The process of smoking helps to preserve meat, and, if smoked properly, and with the right kind of fuel, adds a desirable flavor to meat. The creosote formed by the combustion of the wood closes the pores to some extent, and excludes the air. This also helps to keep out the insects.

The size of smokehouse to build depends on the amount of meat that is to be smoked. In a house eight feet square and ten feet high, the hams, sides, and shoulders of three to five hogs can be smoked at one time. Ventilation should be provided to carry off the warm air in order to prevent overheating the meat. A chimney, made by placing a six inch tile in the roof, makes a good ventilator. The smoke house walls may be built of lumber, brick, or concrete.Lumber would be the cheapest, but least permanent, and concrete the most costly. Brick is no doubt the most satisfactory material for a small smoke house in southern China. Mud bricks may be used, but burnt clay bricks are more lasting. The roof should be made of tile. The best material for the floor is large square tiles, called in Chinesetaai ch’uen(大磚). Concrete or brick may also be used, but would be more expensive thentaai ch’uen.

A good arrangement is to have the fire box outside the smoke house, with a flue to carry the smoke into the smoke house. When this cannot well be arranged, a fire may be built on the floor of the house, and the meat shielded from heavy smoke by a sheet of tin, about four feet square, placed over the fire between the fire and the meat, about three feet above the floor.

Lychee, or any other hard wood, makes good fuel for smoking meat. Resinous woods, such as pines and cedars, should never be used as they give an objectionable flavor to the meat due to turpentine which they contain.

Meat that is to be smoked should be removed from the brine and thoroughly washed in tepid water in order to clean off the coat of pickle that has formed on the surface of the meat. It can then he hung up in the smokehouse, but should be allowed to drain for a day or two before the fire is started. The pieces of meat should be hung so that the air can pass freely between them.

For the first day or two, the fire should be slow, in order that the warming of the meat may be gradual. In clear, dry weather, smoking may continue from the day the smoking begins until it is completed, which should be in one to three weeks, the length of time depending on the size of the pieces of meat and on the weather. When sufficiently smoked, the meat will have a characteristic straw color. Meat should never be smoked on a damp day, because in a damp atmosphere moisture will condense on the meat, and moist meat will not smoke well. Light smoking for two weeks is better than heavy smoking for one week. With a longer period of smoking the smoke will enter the meat more thoroughly.

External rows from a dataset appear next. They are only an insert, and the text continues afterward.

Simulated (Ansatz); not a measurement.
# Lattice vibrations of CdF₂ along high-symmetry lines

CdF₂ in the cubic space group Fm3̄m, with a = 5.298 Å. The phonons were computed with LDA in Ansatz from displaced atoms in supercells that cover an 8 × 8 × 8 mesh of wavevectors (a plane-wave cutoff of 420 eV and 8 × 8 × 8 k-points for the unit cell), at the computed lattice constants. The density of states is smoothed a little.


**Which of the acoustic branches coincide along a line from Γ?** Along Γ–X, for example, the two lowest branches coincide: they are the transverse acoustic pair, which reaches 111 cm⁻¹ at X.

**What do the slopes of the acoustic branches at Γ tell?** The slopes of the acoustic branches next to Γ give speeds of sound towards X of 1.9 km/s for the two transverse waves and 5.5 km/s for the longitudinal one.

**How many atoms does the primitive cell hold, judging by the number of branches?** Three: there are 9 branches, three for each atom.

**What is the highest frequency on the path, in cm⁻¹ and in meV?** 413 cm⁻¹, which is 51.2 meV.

During cool weather smoked meats may be left in the smokehouse for some time after the smoking process is completed. The house should be kept dark in order to keep out flies, and it should be well ventilated so as to prevent dampness. A dry, cool cellar, with free circulation of fresh air, will be a satisfactory place for keeping smoked meats.

If the smoked meat is to be kept only a short time, it needs only to be hung up without covering. For longer keeping, it is well to wrap first in paper, and then in burlap, canvass or muslin, and bury the meat in a grain bin or box of sand. The object of this is to provide a condition which will be uniform in temperature and keep out insects.

A coat of ground pepper, rubbed into the meat before wrapping, will be distasteful to insects.

After smoked meat has become thoroughly dry, it may be wrapped in parchment paper and enclosed in a heavy muslin or canvass, which should be covered with yellow wash or ordinary lime white wash with glue added.

For one hundred pounds hams or bacon, take: three pounds barytes (barium sulphate), .06 pound glue, .80 pound chrome yellow (lead chromate), .40 pound flour, and twelve pounds water.

Put the flour in the water, dissolving all lumps thoroughly. Dissolve the chrome in a quart of water in a separate vessel, and add the solution and the glue to the flour and water. Bring the whole to a boil, and add the barytes slowly, stirring constantly. Make the wash the day before it is required. Stir it frequently when using, and apply with a brush.